Additionally, if your software isn't a permanent solution for consumers, you may see a higher churn rate, which isn't bad if you expect this outcome.
However, seeing a high churn rate is extremely worrying if your software relies on constant user retention and interaction. SaaS companies will look at their features and pricing strategies when they notice a higher-than-average churn rate.
Track Your Product Signups
SaaS companies focusing on a freemium or trial version should look at how many people sign up for their product. SaaS companies use their product signup metric to indicate how well their product and marketing efforts are doing in the public eye.
While it's not the fanciest or most complex KPI, it's still a very strong indicator of how healthy your product is. For example, if people sign up willingly and independently, the information and features you display on your website show positive signs of success.
If your product signup rates aren't that great, there must be problems with your marketing strategy or product information. Checking to see if people understand why your product benefits them is the first logical place to start.

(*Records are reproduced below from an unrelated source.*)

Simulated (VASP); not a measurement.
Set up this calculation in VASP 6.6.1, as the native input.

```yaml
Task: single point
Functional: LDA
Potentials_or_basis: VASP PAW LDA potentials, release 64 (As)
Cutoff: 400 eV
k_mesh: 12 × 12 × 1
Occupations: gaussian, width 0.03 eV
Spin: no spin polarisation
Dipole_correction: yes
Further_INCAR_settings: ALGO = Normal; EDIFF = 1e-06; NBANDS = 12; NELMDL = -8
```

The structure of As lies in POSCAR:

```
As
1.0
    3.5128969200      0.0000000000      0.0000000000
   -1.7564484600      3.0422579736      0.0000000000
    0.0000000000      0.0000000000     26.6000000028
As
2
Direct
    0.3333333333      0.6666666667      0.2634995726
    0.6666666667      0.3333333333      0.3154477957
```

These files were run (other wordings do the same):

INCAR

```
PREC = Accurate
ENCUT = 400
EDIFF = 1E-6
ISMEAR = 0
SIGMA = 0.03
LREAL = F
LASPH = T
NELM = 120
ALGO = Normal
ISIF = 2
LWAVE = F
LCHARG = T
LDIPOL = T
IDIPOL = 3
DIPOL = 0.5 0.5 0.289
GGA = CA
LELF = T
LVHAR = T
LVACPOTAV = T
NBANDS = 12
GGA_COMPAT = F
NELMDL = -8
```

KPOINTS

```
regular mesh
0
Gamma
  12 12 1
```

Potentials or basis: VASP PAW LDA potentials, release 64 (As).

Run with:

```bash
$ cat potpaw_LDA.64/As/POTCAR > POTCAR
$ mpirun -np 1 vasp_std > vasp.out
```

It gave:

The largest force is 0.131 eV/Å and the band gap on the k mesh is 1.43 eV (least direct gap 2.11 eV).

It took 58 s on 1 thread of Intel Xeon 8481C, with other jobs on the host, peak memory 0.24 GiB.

As a KPI, your product signups tie into your marketing efforts more than any other KPI. Providing the right information to the right target audience will not only increase your signups, but it will also improve your PQL and save you more money.
Address Your Support Ticket Creation Rate
Using your support ticket creation rate as a KPI will help you understand your users' value and help improve your product's quality. You want your product to stand out and be better than your competitors, so paying attention to these tickets is vital.
Once you look at the rate at which tickets are coming in, you want to look at the ticket's content. What issues are arising, and why are they important enough for the consumer to go out of their way to submit a support ticket? Solve these issues and make them your top priority.
Keeping your support tickets low means your business actively addresses issues and your customers are happy. That leads to improved brand loyalty and impacts your MRR and other KPIs.
Important Areas Your KPI Should Focus On
Not every metric and KPI will apply to your business, but most of the ones discussed here will. Even so, it's important to understand what your KPIs must focus on. If you're not going to use any of the ones on this list, at least ensure the ones you're using focus on one of these categories.
- Revenue: Your revenue is vital to keeping your business alive, so using KPIs that give you an idea of the health of your revenue is extremely important for SaaS companies. KPIs like MRR and average revenue per account are great revenue-focused KPIs.
- Marketing and Sales: KPIs like organic traffic, paid traffic, PQL, and customer acquisition cost give you insight into your marketing and prospecting efforts, so keep these in mind.
- Retention: Use KPIs that show customer retention change. Your CRR and MRR show how well you hold your customers and help you make decisions directly impacting your product quality.
- Customer Service: Try focusing on customer service-focused KPIs. Support tickets, product guides, and billing assistance sometimes come as an afterthought to many, but keeping an eye on these things will separate you from competitors.
- Engagement: Engagement KPIs have one purpose, keep the customer using your software. For example, churn rate is a KPI that helps measure customer engagement.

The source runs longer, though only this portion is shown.